We feel the wounds. I am speechless, wordless, practically thoughtless with it all. The pain of oppression runs deep, so deep. I don’t know how to write about it or talk about it. All I can do is keep listening and try to understand more and more. And keep feeling the hurt with others. Look inward. Try to keep looking outside of my self and my little concerns. And then finally look upward.

Thank you Mrs ESTJ for helping me to update this blog.

7 comments

    1. Part of the trick, I think, is not to try to understand it, or fit it into your world. Just accept it. Exactly as told to you. It doesn’t fit in your world. Nor do we want it to. Our aim is to take it out of our world, and thereby allow everyone to live in peace, respect and love.

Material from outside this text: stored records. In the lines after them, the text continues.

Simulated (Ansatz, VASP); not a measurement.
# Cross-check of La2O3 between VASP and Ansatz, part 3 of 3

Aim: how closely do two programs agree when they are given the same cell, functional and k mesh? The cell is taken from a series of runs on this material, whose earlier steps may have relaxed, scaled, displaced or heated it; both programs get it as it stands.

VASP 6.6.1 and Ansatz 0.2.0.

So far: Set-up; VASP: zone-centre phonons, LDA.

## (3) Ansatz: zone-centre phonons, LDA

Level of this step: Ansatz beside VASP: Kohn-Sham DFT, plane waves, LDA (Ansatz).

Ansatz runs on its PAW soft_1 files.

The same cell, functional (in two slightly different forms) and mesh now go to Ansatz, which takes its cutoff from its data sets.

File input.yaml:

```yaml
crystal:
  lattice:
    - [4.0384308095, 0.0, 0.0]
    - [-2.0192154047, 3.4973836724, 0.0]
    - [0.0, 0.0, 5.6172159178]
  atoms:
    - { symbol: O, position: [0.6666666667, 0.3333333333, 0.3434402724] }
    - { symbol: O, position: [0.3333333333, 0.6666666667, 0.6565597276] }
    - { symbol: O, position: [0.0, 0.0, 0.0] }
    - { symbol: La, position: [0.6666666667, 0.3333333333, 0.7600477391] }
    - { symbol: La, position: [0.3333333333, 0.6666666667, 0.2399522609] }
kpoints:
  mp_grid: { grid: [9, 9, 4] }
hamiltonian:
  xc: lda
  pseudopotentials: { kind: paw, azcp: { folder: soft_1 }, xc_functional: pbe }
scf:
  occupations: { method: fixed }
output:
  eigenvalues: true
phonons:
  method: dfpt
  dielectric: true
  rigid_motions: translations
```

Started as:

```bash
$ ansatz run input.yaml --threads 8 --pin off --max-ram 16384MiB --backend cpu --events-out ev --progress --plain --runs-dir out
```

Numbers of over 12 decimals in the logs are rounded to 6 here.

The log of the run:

      1. I hate to say this, but white folk can never understand what people of colour go through. Living in fear every time you leave your house, and sometimes while in your house. Being Metis (part white, part First Nations) I am seen by some as white, and by others as my true colour, a creamy red. Being around nice whites is to feel safe, but being around bigots and racists is to be treated like the scum of the earth. Whites think it is okay to push me around, scream at me, look down on me, steal from me, disrespect me, and whatever else they do.
        Worst thing, I never know who is going to be which. And then there are the people that tell me to go home where I came from. They see colour, but they don’t even look to see what colour. That part of me which is First Nations IS home, but they seem to think North America is home to whites, not to any colours. Where does that feeling come from?
        I’ll shut up here. You’ve probably heard more than you want to.